Declaring: ‘He who feeds you, controls you,’ he opposed foreign aid and strove for food sovereignty, instituting land reform and import substitution. He repudiated the debt and the structural adjustment austerity it entailed, and moved to end dependence on the French franc by moving toward a new currency in economic partnership with Ghana.
All this was too much for the Western imperialists. “Too forthright,” “a troublesome man,” “a radical” with “a Marxist vocabulary,” they complained, furious about his consistent ”siding with Cuba, the Soviets, and with Nicaragua” and friendship with Qhaddafi. Secretly US and French intelligence plotted. And they found their Burkinian traitor and frontman in Blaise Compaoré, who with other traitor henchmen pumped 12 bullets into Sankara, ending the people’s revolution.
In 1984, Sankara, in a speech at the UN, had stated, “I come here from a country whose seven million children, women, and men refuse to die from ignorance, hunger, and thirst any longer.”

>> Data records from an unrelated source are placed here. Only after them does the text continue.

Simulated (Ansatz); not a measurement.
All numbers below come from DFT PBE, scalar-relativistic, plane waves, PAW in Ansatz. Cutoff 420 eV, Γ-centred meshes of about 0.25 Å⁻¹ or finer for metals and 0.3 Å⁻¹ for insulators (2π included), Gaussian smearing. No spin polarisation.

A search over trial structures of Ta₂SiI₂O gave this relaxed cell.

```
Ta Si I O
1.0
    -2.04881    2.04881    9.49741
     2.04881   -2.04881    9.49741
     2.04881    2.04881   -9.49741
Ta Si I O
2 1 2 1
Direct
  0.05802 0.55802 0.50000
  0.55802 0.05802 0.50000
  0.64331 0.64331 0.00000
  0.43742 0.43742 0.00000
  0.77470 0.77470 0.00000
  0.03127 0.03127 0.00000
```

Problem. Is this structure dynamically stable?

Compaoré, however, refused to let imperialism die, ensuring instead the desperate poverty and illiteracy of the people for years to follow. While 35 years later Compaore was sentenced in absentia to life imprisonment for Thomas Sankara’s murder, he continues to live in luxury under the protection of the French in their neocolonial state of Côte d'Ivoire. The imperialist criminals, of course, were never charged.